Dr. Andrea
Senior Mentor
Specialties:
Social Sciences, Public Policy, International Development, Economics
Affiliations:
Virginia Tech, Universidad Externado de Colombia
Dr. Andrea is an economist and public policy scholar with more than twelve years of cross-sector experience in research, teaching, and international development. Her career bridges academic research, applied policy design, and institutional collaboration, with a clear mission: to advance equity, access, and effective governance across the United States and Latin America.
Currently based at the School of Public and International Affairs at Virginia Tech, Dr. Briceño teaches graduate-level courses in Research Methods I and II, Quantitative Methods, and Policy Design, where she equips emerging policymakers and analysts with the skills needed to design and evaluate policies that improve lives. Her teaching blends methodological rigor with real-world application, encouraging students to see data not merely as numbers but as stories about people, systems, and opportunities.
In her courses, Dr. Andrea emphasizes critical thinking, ethical inquiry, and methodological precision. She guides students through the process of crafting research questions, selecting appropriate analytical tools, and interpreting evidence in ways that inform meaningful policy decisions. Her teaching has consistently been praised for its clarity, relevance, and capacity to make complex analytical tools—such as regression models, causal inference, and survey design—accessible to students from diverse professional and disciplinary backgrounds.

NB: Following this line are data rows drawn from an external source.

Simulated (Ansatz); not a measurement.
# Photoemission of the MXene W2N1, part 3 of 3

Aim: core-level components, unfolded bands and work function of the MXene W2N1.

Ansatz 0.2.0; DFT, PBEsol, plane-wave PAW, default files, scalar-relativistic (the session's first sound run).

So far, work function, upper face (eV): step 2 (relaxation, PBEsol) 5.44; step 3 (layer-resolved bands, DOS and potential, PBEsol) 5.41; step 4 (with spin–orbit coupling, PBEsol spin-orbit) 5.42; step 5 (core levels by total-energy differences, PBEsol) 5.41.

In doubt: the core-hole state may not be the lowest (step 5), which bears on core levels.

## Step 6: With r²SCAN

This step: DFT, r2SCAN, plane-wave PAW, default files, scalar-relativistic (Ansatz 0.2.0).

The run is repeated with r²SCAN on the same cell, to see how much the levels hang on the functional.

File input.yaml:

Before joining Virginia Tech, Dr. Andrea taught economics courses in her native Colombia, where she contributed to the development of future economists and public sector leaders. Her experience in Latin America has deeply shaped her understanding of development challenges and governance systems in diverse institutional contexts. Fluent in Spanish and English, she brings a cross-cultural perspective that allows her to connect technical analysis with the lived realities of communities and stakeholders across Latin America and the United States.
In addition to her academic roles, Dr. Andrea has collaborated with international and regional organizations, including the Organization of American States (OAS) and the Inter-American Development Bank (IDB). In these engagements, she has designed and evaluated programs focused on institutional reform, social inclusion, and administrative efficiency. Her cross-sector experience—spanning academia, government, and multilateral institutions—has provided her with a holistic view of how evidence can drive better policy and how governance structures can either facilitate or hinder equitable outcomes.
Her research agenda centers on the concept of administrative burdens—the time, effort, and psychological costs that citizens face when trying to access public programs and services. She investigates how bureaucratic complexity, discretionary implementation, and intergovernmental tensions shape the experiences of marginalized groups. Her research seeks to answer questions such as: How do administrative procedures reproduce inequality? Why do citizens in disadvantaged positions often bear higher opportunity costs in their interactions with the state? And how can public institutions reduce these burdens through policy and design innovation?
Dr. Andrea scholarship has appeared in leading peer-reviewed journals in public administration and policy studies. Her recent article, “Gauging the Inequality of Time Use in Government Services,” published in the Journal of Social Equity and Public Administration, exemplifies her interdisciplinary approach. The study analyzes 20 years of U.S. federal government data to uncover how structural inequities manifest through waiting times and access to services. She argues that time itself is an economic resource, one that imposes higher opportunity costs on individuals in disadvantaged positions. By revealing how administrative inefficiencies disproportionately affect low-income and marginalized citizens, the article exposes a hidden layer of inequality within routine bureaucratic encounters—one that has long-term implications for equity, trust in government, and policy legitimacy.
Beyond this publication, Dr. Andrea has conducted and supervised research on education policy, workforce development, immigration, and language access, using mixed-methods designs that integrate large-scale quantitative data with qualitative insights from interviews, focus groups, and document analysis. Her methodological expertise includes advanced quantitative analysis (using Stata, R, and Power BI) and qualitative inquiry (using Atlas.ti and NVivo). She is particularly adept at synthesizing statistical patterns with lived experiences, ensuring that policy recommendations are both empirically sound and contextually grounded.